While TEI understands the CRA’s ability to act is limited without legislative changes, the CRA can, however, consider changing its policy with respect to the evidence it requires to support the conditions of zero-rating to better reflect the modern reality of global e-commerce. TEI also understands that CRA auditors have accepted that a supply of IPP by a non-resident registrant to a recipient that is also outside Canada is zero-rated and have not required proof of self-declarations. This approach, however, is considered on a case-by-case basis only and offers no certainty to suppliers who are impacted.
Questions for CRA
(a) On the basis of the above, TEI requests CRA update Memorandum 4.5.3 and include additional indicators it considers acceptable to support the zero-rating under 10.1 and not simply require self-declarations. Specifically, TEI encourages CRA to consider relevant conditions in Terms & Conditions agreed to between suppliers and recipients to support zero-rating, such as Terms that prohibit the use of the digital content for any commercial purposes as an acceptable indicator that recipient is not registered for GST/HST.

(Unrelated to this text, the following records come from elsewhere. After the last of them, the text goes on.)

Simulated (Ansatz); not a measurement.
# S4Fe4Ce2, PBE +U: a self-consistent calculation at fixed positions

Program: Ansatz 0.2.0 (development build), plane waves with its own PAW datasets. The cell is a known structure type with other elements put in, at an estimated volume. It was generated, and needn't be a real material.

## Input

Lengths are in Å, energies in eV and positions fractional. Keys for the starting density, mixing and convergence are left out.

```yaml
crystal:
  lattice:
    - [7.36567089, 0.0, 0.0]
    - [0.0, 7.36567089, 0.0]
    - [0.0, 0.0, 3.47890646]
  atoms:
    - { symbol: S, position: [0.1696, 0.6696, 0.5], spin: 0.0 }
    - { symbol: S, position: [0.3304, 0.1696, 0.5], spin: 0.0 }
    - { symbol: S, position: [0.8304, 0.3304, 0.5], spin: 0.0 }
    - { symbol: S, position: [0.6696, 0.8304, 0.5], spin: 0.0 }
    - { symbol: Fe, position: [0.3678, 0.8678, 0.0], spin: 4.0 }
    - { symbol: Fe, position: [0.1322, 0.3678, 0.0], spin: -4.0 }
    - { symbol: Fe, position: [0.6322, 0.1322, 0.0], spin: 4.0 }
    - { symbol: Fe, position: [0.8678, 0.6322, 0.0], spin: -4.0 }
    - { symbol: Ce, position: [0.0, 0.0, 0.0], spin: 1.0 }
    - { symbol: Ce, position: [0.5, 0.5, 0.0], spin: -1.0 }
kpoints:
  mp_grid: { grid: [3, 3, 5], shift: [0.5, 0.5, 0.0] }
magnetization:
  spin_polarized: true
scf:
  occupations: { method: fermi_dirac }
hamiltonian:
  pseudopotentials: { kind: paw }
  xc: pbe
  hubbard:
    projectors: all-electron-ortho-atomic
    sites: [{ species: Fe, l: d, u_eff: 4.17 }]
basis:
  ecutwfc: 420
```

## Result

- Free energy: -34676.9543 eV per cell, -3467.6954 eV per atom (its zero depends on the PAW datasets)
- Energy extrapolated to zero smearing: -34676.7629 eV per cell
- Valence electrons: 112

(b) TEI also urges the CRA to permit suppliers to determine residency and location of purchase using address information or geo-location software and not to additionally require self-declarations for residency determination purposes.
CRA response
(a) Supplies of IPP to non-resident, non-registrant recipients are zero-rated at the time they are made provided the conditions outlined in section 10.1 of Part V of Schedule VI of the Excise Tax Act (Canada) (“10.1”) are met.
Definitionally, zero-rating does not apply to any Canadian recipient of the IPP supplier and furthermore, it does not apply to recipients who are regular GST/HST registrants.
The intended use of the IPP is not determinative of the tax treatment so the Terms and Conditions of sale would not be a practical indicator that the conditions of 10.1 are satisfied. For example, a GST-registered, non-resident may be the recipient of a supply of digitized content under terms that prohibit the use for any commercial purpose but the supplier cannot satisfactorily zero-rate the supply.
(b) Suppliers must verify and maintain satisfactory evidence that the supplies are made to persons that meet the registration, residency, and physical location criteria of section 10.1 at the time the supply is made.
Memorandum 4.5.3 states that the CRA will generally accept an online self-declaration with respect to residency and registration status of the recipient and that the CRA will accept the use of geo-location software as a method of verifying that an individual is physically outside Canada when the supply is made.
The CRA is open to other means of determining residency and location that registrants obtain in the ordinary course of their business that reasonably support the conclusion that a supply meets the requirements of section 10.1 (e.g. billing address, home address, payment-related information, IP address, etc.).
Q.13 - Introduction of acceptable error rates thresholds for determining assessments on CRA audits of product sales (CPB)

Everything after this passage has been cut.